Paul Best did not respond to this email:
Dear Paul Best,
Re your story just published https://www.foxnews.com/world/vladimir-putin-will-only-escalate-ukraine-war-sees-conflict-existential-russia-expert-says
May I point out some documented errors. I trust you will make corrections. Or show me the evidence on which your statements are based. (“Browder says so” is not evidence!)
“before Putin expelled him in 2005….
- Browder was expelled for failing to pay $40mil in taxes. I doubt Putin dealt with such issues. Browder is making himself more important than he was.
“clashing with oligarchs and other Russian officials who he believed were taking advantage of the lawlessness of the “Wild East.”
- If you read my article about how Browder and colleagues scammed the Russian titanium company Avisma, you will see he was part of the lawlessness. https://100r.org/2014/05/russian-sanctions-highlight-role-of-western-enablers/
Russian President Vladimir Putin blacklisted Browder in 2005, expelling him from Russia and sending his cronies to seize the assets of Browder’s fund.
- Again he was expelled for failing to pay $40mil in taxes. That didn’t get to Putin’s desk.
A picture taken Dec. 7, 2012, shows a close view of Russian lawyer Sergei Magnitsky’s portrait on the lawyer’s tomb at the Preobrazhenskoye cemetery in Moscow.
Magnitsky was not a lawyer but an accountant who worked for Firestone Duncan and handled Browder’s Hermitage account. Documentation here https://bit.ly/3fD8lan Including link to Browder’s deposition where he admits Magnitsky didn’t go to law school, have a law degree or a law license. See Magnitsky’s interrogations where he is identified as an auditor with Firestone Duncan. Including in 2006, the year before the theft of the Russian Treasury funds.
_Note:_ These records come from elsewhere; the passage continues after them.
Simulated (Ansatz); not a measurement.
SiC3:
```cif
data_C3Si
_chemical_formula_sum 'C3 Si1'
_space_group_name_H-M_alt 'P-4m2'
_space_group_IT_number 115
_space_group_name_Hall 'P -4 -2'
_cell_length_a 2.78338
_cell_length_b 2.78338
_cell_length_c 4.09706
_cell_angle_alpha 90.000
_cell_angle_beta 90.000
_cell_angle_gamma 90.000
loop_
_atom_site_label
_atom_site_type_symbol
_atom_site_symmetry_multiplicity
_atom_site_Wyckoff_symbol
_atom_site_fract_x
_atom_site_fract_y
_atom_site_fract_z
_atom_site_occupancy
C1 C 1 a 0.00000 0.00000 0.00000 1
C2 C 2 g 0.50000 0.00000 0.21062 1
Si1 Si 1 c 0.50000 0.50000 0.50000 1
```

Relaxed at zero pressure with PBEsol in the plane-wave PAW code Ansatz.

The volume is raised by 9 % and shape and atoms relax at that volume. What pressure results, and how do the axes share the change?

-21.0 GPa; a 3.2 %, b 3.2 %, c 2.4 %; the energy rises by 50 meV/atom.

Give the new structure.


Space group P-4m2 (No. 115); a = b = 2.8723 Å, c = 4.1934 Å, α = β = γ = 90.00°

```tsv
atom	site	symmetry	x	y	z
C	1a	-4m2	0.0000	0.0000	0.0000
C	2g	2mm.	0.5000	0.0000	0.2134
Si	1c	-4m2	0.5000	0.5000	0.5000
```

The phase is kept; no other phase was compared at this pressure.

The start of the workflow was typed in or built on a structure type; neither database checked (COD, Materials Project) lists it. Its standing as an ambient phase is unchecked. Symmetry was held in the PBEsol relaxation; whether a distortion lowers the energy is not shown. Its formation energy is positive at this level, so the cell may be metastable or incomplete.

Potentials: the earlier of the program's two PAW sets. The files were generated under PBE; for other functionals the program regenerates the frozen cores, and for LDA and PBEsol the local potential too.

Why does Browder insist he was a lawyer hired in 2007. Because he wants to cover up the fact that tax authorities had been investigating Magnitsky since about 2002 and 3 for involvement in a tax scam in Kalmykia, a department of Russia that allowed companies to cut their taxes in half if 50% of their employees were disabled. Magnitsky paid off some local workers to pretend they were disabled workers at Browder’s shell companies. And he cut $40mil off his taxes. Browder admitted this in his deposition and said “everyone did it.” Which was not true.
“Browder evacuated his staff, liquidated the fund’s holdings and hired a team of attorneys who would eventually accuse Interior Ministry officials of working with criminals to orchestrate a $230 million tax rebate fraud.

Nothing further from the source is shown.